Xiaomi said the YU7 would hit the market in July. Prices of the car, whose basic edition has a driving range of 835km, have yet to be announced.
In January, Xiaomi said on its Weibo social media account that it had full confidence the YU7 would beat the Model Y when Tesla began taking orders for the fully revamped SUV.
The upgraded Model Y, with a driving range of 593km, starts at 263,500 yuan.
“Xiaomi’s first model successfully redrew the EV landscape [in China], and it has become a new Tesla challenger in China because consumers were attracted by the car’s design and technology,” said Tian Maowei, a sales manager at Yiyou Auto Service in Shanghai. “Initial reactions from middle-income consumers showed that the YU7 would also receive thousands of orders once presale starts.”

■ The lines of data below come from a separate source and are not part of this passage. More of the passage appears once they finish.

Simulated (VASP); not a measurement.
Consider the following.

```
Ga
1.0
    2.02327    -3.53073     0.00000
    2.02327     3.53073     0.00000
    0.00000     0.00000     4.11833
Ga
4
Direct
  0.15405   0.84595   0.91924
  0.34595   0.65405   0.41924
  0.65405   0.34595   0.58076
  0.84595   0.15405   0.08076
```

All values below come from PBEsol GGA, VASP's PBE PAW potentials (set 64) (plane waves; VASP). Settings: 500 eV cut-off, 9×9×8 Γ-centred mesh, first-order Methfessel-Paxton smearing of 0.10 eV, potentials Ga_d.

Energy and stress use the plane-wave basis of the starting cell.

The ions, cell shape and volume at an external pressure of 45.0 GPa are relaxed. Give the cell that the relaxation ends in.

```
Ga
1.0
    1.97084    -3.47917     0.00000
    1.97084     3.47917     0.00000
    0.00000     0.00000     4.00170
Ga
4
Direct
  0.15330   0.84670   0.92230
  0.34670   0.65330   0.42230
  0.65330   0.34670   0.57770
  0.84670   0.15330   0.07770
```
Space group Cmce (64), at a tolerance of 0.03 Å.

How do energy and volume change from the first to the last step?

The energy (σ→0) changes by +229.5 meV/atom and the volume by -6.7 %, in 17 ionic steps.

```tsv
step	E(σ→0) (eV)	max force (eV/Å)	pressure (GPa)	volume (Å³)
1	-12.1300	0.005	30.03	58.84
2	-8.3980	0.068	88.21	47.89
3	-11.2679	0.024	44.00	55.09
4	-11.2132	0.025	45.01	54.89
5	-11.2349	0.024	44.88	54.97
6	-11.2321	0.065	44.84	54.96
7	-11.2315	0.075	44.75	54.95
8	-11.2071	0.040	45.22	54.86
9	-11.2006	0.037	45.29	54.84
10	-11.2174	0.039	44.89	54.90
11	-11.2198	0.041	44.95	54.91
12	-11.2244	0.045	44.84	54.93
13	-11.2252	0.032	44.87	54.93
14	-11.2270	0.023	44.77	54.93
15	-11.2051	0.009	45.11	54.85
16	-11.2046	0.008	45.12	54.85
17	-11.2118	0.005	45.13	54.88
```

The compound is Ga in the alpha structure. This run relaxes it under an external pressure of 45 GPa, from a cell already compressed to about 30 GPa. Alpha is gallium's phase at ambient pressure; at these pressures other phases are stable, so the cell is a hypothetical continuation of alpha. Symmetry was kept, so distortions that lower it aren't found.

Analysts and consumers had expected Xiaomi to launch the YU7 at the Shanghai Auto Show in late April, but sales executives told the Post during the event that the carmaker would unveil the new model in May.
They added that buyers would have to wait for several months before the new car is delivered due to a production shortage.
Tesla, with its Model 3 and Model Y vehicles assembled at the Shanghai Gigafactory, has been the front-runner in the mainland’s premium EV segment since 2020, but the US carmaker has been losing market share to local rivals led by BYD, the world’s largest EV builder, and Xiaomi since 2024.
Last month, sales of the Model 3 on the mainland fell 66.3 per cent to reported sales of 8,747 units from March, while Xiaomi delivered more than 28,000 SU7s in April.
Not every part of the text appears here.